Adam - The Developer

Posted on Mar 18

No Redis. No Kafka. Just Postgres. I Built Chat.

#webdev #programming #database #architecture

Everyone reaches for Redis and Kafka the moment they need real-time. What if you didn't have to?

I'm not anti-Redis. I'm not anti-Kafka. I'm anti-"add another distributed system because we're nervous." I've watched teams ship a broker cluster before they even had a throughput problem, then spend the next year learning the operational and failure semantics of that cluster while their database sat there, underused, doing a fraction of what it was capable of.

So I built a chat application that does the hard parts: multi-node real-time delivery, per-room ordering, presence, typing indicators, using Postgres as both the source of truth and the real-time message bus.

No brokers. No Redis. No RabbitMQ. No separate pub/sub service. Just Postgres, NestJS, and raw WebSockets.

TL;DR - Repo url here: https://github.com/adamreaksmey/chat-application-with-postgres

The Bet: "Just Postgres" Is Enough
The Core Mechanism: Triggers + LISTEN/NOTIFY as the Message Bus
Schema Decision: Per-Room Sequences for Gapless Ordering
Schema Decision: NOTIFY on Insert, With the Full Payload
Node Mechanics: A Dedicated LISTEN Client + In-Process Event Routing
Reference-Counted Room Subscriptions
Exponential Backoff Reconnect for the LISTEN Connection
Horizontal Scaling: Stateless Nodes + Nginx least_conn + Postgres Fanout
The Unsexy Part: Postgres Settings That Mattered
The Detour I Didn't Keep: Sharding LISTEN/NOTIFY
The Performance Turning Point: Batched Fanout + One Batch Send per Room per Tick
Proof: Load Test Results
Tradeoffs (The Part You Should Actually Read)
The Takeaway

1. The Bet: "Just Postgres" Is Enough

The architecture decision was intentionally provocative:

Persist everything in Postgres: users, rooms, room_members, messages, presence, typing.
Emit real-time events from Postgres using triggers + pg_notify.
Consume events in Node using a dedicated LISTEN connection.
Fan out to clients over raw WebSockets (JSON-framed events).
Scale horizontally by running multiple identical, stateless app nodes behind Nginx.

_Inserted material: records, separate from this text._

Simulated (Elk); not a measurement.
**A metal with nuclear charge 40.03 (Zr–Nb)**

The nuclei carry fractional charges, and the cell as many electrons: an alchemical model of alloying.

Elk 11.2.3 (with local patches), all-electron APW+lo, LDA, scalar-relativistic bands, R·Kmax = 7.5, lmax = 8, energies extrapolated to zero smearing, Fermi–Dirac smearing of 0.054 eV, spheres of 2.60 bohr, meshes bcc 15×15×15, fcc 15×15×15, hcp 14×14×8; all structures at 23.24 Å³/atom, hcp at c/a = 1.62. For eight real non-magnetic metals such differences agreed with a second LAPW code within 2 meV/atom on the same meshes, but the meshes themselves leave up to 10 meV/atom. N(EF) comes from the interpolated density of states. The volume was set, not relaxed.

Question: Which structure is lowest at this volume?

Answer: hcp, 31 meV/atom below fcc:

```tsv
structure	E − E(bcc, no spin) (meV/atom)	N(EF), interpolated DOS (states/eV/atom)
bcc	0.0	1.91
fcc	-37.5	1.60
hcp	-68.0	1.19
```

The thesis: in most apps, the database is already your most reliable coordination point. If you're writing a row anyway, you can publish the corresponding event from the same transaction boundary. No second system. No "eventual consistency between your DB and your broker." One write, one source of truth.

Why not Redis pub/sub?

Redis pub/sub is fast, but it introduces questions you now have to answer:

What happens to messages when a subscriber is offline? Redis doesn't care.
How do you replay history for a reconnecting client? Redis doesn't store it.
Who owns ordering? You do, now, in application code.

Postgres already answers all of these. Transactional writes give you ordering. The messages table gives you history. LISTEN/NOTIFY gives you the real-time transport. The only thing you give up is the comfort of reaching for a familiar tool.

2. The Core Mechanism: Triggers + LISTEN/NOTIFY as the Message Bus

At the center is a single idea:

When a message row is inserted, Postgres fires a trigger. The trigger calls pg_notify. Every app node that is LISTENing on that channel receives the payload and pushes it to its connected WebSocket clients.

That sounds almost too simple. The complexity is in doing it correctly:

Per-room ordering that holds under concurrent inserts.
Efficient subscribe/unsubscribe as clients join and leave rooms.
Automatic reconnect when the LISTEN connection drops.
Backpressure so one slow client doesn't stall delivery to everyone else.

Let's walk through each piece.

3. Schema Decision: Per-Room Sequences for Gapless Ordering

Chat is not just "messages exist." Chat requires: clients can ask for history since the last message they saw and expect a cursor that is gapless, stable, and per-room.

BIGSERIAL primary keys don't give you that. Postgres sequences are non-transactional by design: rolled-back transactions burn sequence values, leaving gaps. You can't use id > last_seen as a reliable "catch me up" cursor.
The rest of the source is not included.